Yesterday, I commented on the strikingly broad authority the Obama administration proposed in its draft Authorization for the Use of Military Force in Syria, and argued that Senate leaders’ attempts to narrow the proposed authorization were misguided: “Congress shouldn’t ‘fix’ what the president shouldn’t have.”
The Senate Foreign Relations Committee’s revised AUMF, released this morning, hasn’t changed my mind.
- They’ve added some adjectives to the operative clause, authorizing the president “to use the Armed Forces of the United States as he determines to be necessary and appropriate in a limited and tailored manner” (bespoke airstrikes?) against “legitimate military targets,” and tightened the stated goals somewhat. But again “he determines” whether those conditions have been met.
- They’ve added some time limits – 60 days, with a one‐time 30‐day renewal if the president certifies he needs it — much like the limits in the War Powers Resolution. But recall that Obama blew past the WPR’s time limits two years ago in Libya, becoming the second president ever to do so. (Bill Clinton – like Obama, a former constitutional law professor–was the first. Remember, “Never Let Law Profs Near the Oval Office”)
- Worst of all, despite purporting to bar “the use of the United States Armed Forces on the ground in Syria for the purpose of combat operations” (Sec. 3) and limit airstrikes to targets “in Syria,” (Sec. 2(a)), the draft (unwittingly?) undermines those restrictions at the outset. The revised AUMF gives away the game in the last clause of Section 1 with a gratuitous and overbroad concession about the scope of the president’s authority to use force without congressional authorization: “the President has authority under the Constitution to use force in order to defend the national security interests of the United States.” That’s far broader than the WPR’s description of the president’s independent constitutional authority to take action in “a national emergency created by attack upon the United States… or its armed forces”–and broader than the original understanding that the president retained the power to “repel sudden attacks.” The language in the Committee’s draft AUMF implicitly endorses a power to launch sudden attacks when the president deems them in “the national security interests of the United States.”

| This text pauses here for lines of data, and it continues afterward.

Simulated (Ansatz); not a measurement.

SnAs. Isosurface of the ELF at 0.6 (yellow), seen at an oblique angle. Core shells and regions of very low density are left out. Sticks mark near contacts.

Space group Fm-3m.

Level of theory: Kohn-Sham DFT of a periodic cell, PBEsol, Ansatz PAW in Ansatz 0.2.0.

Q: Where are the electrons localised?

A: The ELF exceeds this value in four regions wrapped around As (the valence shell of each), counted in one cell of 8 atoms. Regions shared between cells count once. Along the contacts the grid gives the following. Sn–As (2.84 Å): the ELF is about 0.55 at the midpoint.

Former Bush OLC head Jack Goldsmith calls it “the broadest such clause I have ever seen”–“the draft AUMF enhances, through congressional recognition, the President’s claims of independent constitutional authority to use force in Syria.” Coupled with other provisions in Section 1 affirming that Syria’s possession and use of unconventional weapons “constitute a grave threat to … the national security interests of the United States,” – that phrase again – it gives President Obama additional cover to go beyond what’s authorized in the resolution – flouting the time limits, introducing ground troops, striking targets outside of Syria, and the like.
Goldsmith sums up: “If the Senate draft becomes law, the President should be very pleased.” Americans, who are rightly sick of Middle Eastern entanglements and Tomahawk humanitarianism, will likely have a very different view.